There is a video circulating on social media in which Ritesh Tiwari, a newly elected Bharatiya Janata Party legislator from the Kashipur-Belgachia constituency, says after winning Bengal assembly election 2026 that he will not do a single work for Muslim community, nor even issue certificates to them, because neither did they vote for him nor did he seek their votes.
Unfortunately, such remarks are no longer unusual in the world’s largest democracy. After elections, BJP leaders and legislators increasingly make statements that openly draw political lines along religious identities. In Bengal, before Tiwari, Suvendu Adhikari — now the chief minister — had made a similar remark soon after the results from his Nandigram seat were announced.
The larger question, therefore, is this: how are Muslims in India expected to vote for the BJP?
Representation Crisis: The Vanishing Muslim Candidate in BJP
Whenever elections are announced, political parties begin selecting candidates. Yet, election after election, the world’s largest political party has almost completely stopped nominating Muslims. In the 2024 Lok Sabha elections, the BJP did not field a single Muslim candidate among its more than 400 contestants. The pattern has been repeated across several Assembly elections as well. It followed during Bengal assembly polls too. A decade ago, in rare cases, the party would still field one or two Muslim candidates. Today, even that token presence has nearly disappeared.
Some BJP leaders argue that Muslims are not sufficiently associated with the party, and therefore there are not enough viable Muslim faces to nominate. But that explanation appears weak. The BJP has minority wings across districts in India, and its outreach among sections of Pasmanda Muslims has visibly expanded over the years. More importantly, a party capable of producing chief ministerial candidates out of no where can surely identify Muslim candidates too — if it genuinely wishes to.
Increasingly, the absence of Muslim candidates appears less like an organisational limitation and more like a political strategy (marginalization of Muslims) aimed at consolidating Hindu votes through polarisation.
Campaigning and Manifestos: Decoding the Strategy of Polarisation
But the issue is not limited to candidate selection alone. Muslims — India’s largest religious minority — can still choose to vote for the BJP. Yet between the declaration of candidates and the casting of votes, two crucial phases shape the political atmosphere of every election.
The first is campaigning. From district-level leaders to MPs, ministers, chief ministers, Home Minister Amit Shah, and Prime Minister Narendra Modi’s hate speeches has repeatedly become part of election campaign. Civil society groups often write open letters to the Election Commission of India demanding action against communal campaigning and inflammatory remarks. Yet meaningful intervention rarely follows. Over time, such rhetoric has become so routine that many Indians barely react to it anymore. What was once considered extraordinary is now treated as standard election language.
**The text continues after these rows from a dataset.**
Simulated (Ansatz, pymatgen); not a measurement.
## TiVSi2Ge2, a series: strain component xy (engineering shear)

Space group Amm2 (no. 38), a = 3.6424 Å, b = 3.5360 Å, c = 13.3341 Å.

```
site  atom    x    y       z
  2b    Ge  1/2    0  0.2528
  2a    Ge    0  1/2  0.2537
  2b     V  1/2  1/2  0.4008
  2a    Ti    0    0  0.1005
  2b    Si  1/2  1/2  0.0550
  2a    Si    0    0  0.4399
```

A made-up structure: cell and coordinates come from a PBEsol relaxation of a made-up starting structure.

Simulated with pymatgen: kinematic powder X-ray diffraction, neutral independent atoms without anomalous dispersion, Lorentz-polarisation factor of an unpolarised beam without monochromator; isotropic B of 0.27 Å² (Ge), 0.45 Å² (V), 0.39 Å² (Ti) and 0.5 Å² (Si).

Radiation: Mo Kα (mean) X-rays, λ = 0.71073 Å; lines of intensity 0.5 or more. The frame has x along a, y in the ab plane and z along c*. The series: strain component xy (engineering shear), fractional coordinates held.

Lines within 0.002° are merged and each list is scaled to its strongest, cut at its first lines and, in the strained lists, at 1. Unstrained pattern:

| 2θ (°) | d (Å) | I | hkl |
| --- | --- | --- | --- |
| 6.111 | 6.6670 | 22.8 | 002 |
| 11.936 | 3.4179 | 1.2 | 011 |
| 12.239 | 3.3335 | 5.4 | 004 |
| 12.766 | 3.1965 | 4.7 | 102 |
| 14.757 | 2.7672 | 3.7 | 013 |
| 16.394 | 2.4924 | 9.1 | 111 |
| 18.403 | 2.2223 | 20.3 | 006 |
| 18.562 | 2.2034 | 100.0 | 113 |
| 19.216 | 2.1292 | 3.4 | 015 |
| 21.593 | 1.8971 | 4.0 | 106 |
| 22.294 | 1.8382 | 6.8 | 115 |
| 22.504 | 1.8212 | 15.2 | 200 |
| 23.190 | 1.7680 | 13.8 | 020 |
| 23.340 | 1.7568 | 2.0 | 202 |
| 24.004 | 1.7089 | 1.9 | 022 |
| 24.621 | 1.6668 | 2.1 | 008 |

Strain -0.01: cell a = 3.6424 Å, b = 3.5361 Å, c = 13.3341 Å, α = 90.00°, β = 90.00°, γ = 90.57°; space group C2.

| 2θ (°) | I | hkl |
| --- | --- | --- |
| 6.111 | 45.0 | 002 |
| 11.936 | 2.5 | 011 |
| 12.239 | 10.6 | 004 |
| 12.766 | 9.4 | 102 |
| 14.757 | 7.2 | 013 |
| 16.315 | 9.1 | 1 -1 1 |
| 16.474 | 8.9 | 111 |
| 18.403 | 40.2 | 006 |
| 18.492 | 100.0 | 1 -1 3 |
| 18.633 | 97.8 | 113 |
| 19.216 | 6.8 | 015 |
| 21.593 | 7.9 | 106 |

The second phase is the manifesto. Every party releases a document outlining its vision and priorities for the next five years. Yet BJP manifestos and campaign promises frequently include proposals centred on minority-related laws, religious conversions, madrasa regulations, or the Uniform Civil Code — issues that many Muslims interpret as signals directed against them. In this way, campaign rhetoric gradually transforms into policy language.
So when Muslims are denied representation in candidate selection, targeted through polarising election speeches, and confronted with manifestos that often amplify their insecurities, how are they expected to feel politically included within the BJP’s project?
The Trust Deficit: Why the Saffron Brigade Struggles for the Muslim Vote
It is also important to note that Muslims, in most constituencies, vote overwhelmingly for non-Muslim candidates. Their voting behaviour is not solely driven by religious identity. In fact, one of the enduring ironies of Indian politics is that Muslims are repeatedly asked to prove their secularism, while parties openly mobilising religious majoritarianism rarely face the same scrutiny.
Perhaps that is why the real question is not, “Why don’t Muslims vote for the saffron brigade?” The more uncomfortable question is: what meaningful political, symbolic, or moral reason has the BJP offered Muslims to trust it with their vote?
Needless to revisit what is already well documented in the public domain — the BJP’s political rise was closely linked to the Rath Yatra movement centred around the demand for the demolition of the Babri Masjid. Over the last decade as well, new political phrases and narratives such as ‘Love Jihad’, ‘Land Jihad’, ‘Ghuspethia (infiltrator)’, and even ‘bulldozer justice’ have increasingly entered mainstream discourse, almost always with Muslims at the centre of suspicion or hostility.
The citizenship question has increasingly been turned into a life-altering and fear-driven issue through policies such as the CAA and NRC. And now, the newly introduced Special Intensive Revision (SIR) is widely being perceived by many as merely a new name for the NRC, further deepening anxieties around identity, documentation, and belonging.
At the same time, the country has repeatedly witnessed how crimes involving Muslims are often projected as civilisational threats, while cases where Muslims themselves become victims frequently fail to evoke the same outrage, urgency, or justice. In such an atmosphere, the real surprise is not that Muslims hesitate to vote for the BJP. The real question is whether the BJP has genuinely attempted to create the conditions in which Muslims can feel politically respected, represented, and secure enough to trust it with their vote.